After running the database maintenance, details of which are below, on over 350 sites over the weekend, we noticed an increase in speed for our flagship site bryght.com (its database was reduced to 1/10 its original size!) as well as some of the sites we targeted for special attention. We're still waiting for word from those we've contacted specifically, so until we hear from them, we're not ready to say what we've done has successfully rooted out the 500 error problems people have been seeing on the hosted service. (We're waiting to hear from them as they are the people who watch over the site the most.) This evening we'll run the database maintenance on our newer sites, but we don't expect to see as much improvement as we did with the older sites, partly because the newer sites handle their individual databases better, and because at the outset we had the "Database Logging" module disabled by default. The equivalent module on older sites was filling up databases, making them run slowly for many operations.
A note on what we did to older databases, which we'll also do for newer sites tonight: we cleaned out the following database tables, which don't contain any content but rather user login sessions and old system logs: accesslog, watchdog, and sessions. Clearing out the last one means everybody on the site will be logged out. We hope that the inconvenience of having to login again is outweighed by a faster-running site overall. About 180 sites will undergo maintenance tonight, but like I say, we don't expect the performance gain to be the same as with older sites.
At any time during the day, please let us know if you encounter Internal Server 500 errors and what you were doing when it happened so we can take a deeper look. We will update this post with a comment when we're done with tonight's maintenance, and follow up with a post tomorrow morning.

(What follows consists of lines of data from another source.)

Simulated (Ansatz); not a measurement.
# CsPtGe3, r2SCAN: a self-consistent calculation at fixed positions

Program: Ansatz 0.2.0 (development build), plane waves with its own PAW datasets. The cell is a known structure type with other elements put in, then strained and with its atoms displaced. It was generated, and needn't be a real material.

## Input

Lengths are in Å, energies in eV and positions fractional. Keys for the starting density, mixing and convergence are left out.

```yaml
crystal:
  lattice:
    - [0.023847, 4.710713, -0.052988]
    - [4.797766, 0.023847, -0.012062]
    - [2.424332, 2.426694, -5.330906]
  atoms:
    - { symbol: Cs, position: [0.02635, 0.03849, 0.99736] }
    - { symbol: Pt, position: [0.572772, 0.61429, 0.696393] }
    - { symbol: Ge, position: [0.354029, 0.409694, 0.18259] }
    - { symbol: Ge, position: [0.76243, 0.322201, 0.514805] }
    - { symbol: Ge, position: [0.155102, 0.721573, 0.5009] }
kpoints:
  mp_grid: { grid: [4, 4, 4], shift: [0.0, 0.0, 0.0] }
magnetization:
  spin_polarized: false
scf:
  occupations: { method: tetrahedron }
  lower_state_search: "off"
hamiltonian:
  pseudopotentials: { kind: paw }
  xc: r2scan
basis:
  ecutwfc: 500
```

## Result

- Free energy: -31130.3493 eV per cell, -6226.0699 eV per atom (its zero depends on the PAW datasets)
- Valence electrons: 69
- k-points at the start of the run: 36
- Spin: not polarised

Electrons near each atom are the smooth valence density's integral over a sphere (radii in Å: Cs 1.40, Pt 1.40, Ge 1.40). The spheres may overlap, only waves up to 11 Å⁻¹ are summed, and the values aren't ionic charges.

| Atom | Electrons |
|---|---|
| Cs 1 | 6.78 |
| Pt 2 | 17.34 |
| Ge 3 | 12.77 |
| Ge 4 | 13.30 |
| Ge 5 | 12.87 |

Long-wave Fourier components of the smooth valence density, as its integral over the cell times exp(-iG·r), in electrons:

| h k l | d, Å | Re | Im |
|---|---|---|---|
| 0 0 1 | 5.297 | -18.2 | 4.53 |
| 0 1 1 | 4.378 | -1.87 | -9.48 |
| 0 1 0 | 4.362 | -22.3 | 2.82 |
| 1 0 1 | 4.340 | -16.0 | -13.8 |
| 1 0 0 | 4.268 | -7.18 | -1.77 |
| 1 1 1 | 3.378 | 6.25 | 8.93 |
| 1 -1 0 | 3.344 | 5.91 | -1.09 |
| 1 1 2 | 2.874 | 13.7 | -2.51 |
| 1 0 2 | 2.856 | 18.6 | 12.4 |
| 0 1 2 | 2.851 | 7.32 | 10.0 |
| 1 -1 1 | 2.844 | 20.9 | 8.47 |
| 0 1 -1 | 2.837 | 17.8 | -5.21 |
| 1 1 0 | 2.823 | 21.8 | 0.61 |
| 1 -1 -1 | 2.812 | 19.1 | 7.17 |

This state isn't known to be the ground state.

We have the database maintenance scripts written, and this morning we tested them out on one of our older sites (that we built for ourselves). We did say that we would do the maintenance overnight, but we were so happy with how fast and smoothly the test went that we decided to run it on 100 active sites on this, a Friday afternoon, and evaluate from there. We make backups on every site before proceeding with the maintenance, so no content will be lost.
If you see something unusual or unexpected on our site, please continue to report it and we'll look at it right away.
Yesterday morning everybody on the hosted service experienced their site going down, and since then sites have experienced numerous 500 errors. (Some sites have experienced this off and on for the past few weeks as well.) We are currently finishing with the checks of all databases on the hosted service, and then we will run some proactive maintenance—i.e. deleting the data from sessions, accesslog and watchdog tables that have not been automatically cleared like they should have. Don't let that stop you from reporting errors you see that you think are out of place. If you see "500 error", please send in a report with the URL of your site and we can double-check that you're on the list for the planned maintenance.